# Hondas rent for \$25 per day and \$.24 (24 cents) per mile.

Toyotas rent for \$31 per day and \$.19 (19 cents) per mile.

Write a cost equation for each rental car The distance from Monterey, Ca to San Francisco, Ca is about 110 miles. Which car would be the better choice to rent for a one-way drive to San Francisco from Monterey?
Which car would be the better choice to rent for a round-trip drive from Monterey to San Francisco and back?
What is the break-even point for both rental cars, include the mileage and cost.
My answer for the first part: Let x = number of miles driven. Let y = cost to rent cars

l70970

## To calculate the cost of renting each car, we can use the given information:

For the Honda:

Cost per day = \$25
Cost per mile = \$0.24

The cost equation for the Honda would be:
Cost = \$25 (day) + \$0.24 (mileage)

For the Toyota:

Cost per day = \$31
Cost per mile = \$0.19

The cost equation for the Toyota would be:
Cost = \$31 (day) + \$0.19 (mileage)

Now let's use these equations to determine which car would be the better choice for different scenarios.

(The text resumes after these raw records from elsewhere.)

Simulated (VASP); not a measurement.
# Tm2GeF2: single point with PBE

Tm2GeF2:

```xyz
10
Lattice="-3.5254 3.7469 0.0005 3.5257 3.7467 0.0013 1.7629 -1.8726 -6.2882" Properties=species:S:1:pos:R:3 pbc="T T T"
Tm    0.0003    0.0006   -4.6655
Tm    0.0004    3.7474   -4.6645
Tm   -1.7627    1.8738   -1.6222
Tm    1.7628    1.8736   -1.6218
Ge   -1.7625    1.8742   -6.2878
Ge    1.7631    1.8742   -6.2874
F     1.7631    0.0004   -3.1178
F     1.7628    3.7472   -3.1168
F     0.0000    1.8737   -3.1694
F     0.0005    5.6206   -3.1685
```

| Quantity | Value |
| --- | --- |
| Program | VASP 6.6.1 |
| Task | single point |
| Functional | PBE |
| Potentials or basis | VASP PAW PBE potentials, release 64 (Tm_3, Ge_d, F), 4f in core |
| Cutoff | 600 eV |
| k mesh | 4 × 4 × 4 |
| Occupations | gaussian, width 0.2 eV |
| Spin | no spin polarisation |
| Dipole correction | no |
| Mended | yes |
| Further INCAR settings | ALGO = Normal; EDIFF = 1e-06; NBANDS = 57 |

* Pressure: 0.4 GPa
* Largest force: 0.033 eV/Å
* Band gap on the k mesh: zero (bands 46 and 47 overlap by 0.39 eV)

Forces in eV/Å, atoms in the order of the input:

1. One-way drive from Monterey to San Francisco:
Given that the distance from Monterey to San Francisco is 110 miles, we can substitute x = 110 into the cost equations for both cars and compare the results to find the cheaper option.

For the Honda:
Cost = \$25 (day) + \$0.24 (110 miles)
Cost = \$25 + \$26.40
Cost = \$51.40

For the Toyota:
Cost = \$31 (day) + \$0.19 (110 miles)
Cost = \$31 + \$20.90
Cost = \$51.90

In this case, the Honda would be the better choice as it is slightly cheaper.

2. Round-trip drive from Monterey to San Francisco and back:
Since this is a round-trip, the distance traveled would be double the one-way distance, which is 220 miles. We can substitute x = 220 into the cost equations and compare the results.

For the Honda:
Cost = \$25 (day) + \$0.24 (220 miles)
Cost = \$25 + \$52.80
Cost = \$77.80

For the Toyota:
Cost = \$31 (day) + \$0.19 (220 miles)
Cost = \$31 + \$41.80
Cost = \$72.80

In this case, the Toyota would be the better choice as it is cheaper.

3. Break-even point:
To find the break-even point for both rental cars, we can set the cost equations equal to each other and solve for x (mileage).

For the Honda and Toyota:
\$25 + \$0.24x = \$31 + \$0.19x

Simplifying the equation:
\$0.05x = \$6
x = \$6 / \$0.05
x = 120 miles

Therefore, the break-even point for both rental cars is 120 miles. If you drive more than 120 miles, the Toyota would be cheaper, and if you drive less than 120 miles, the Honda would be cheaper.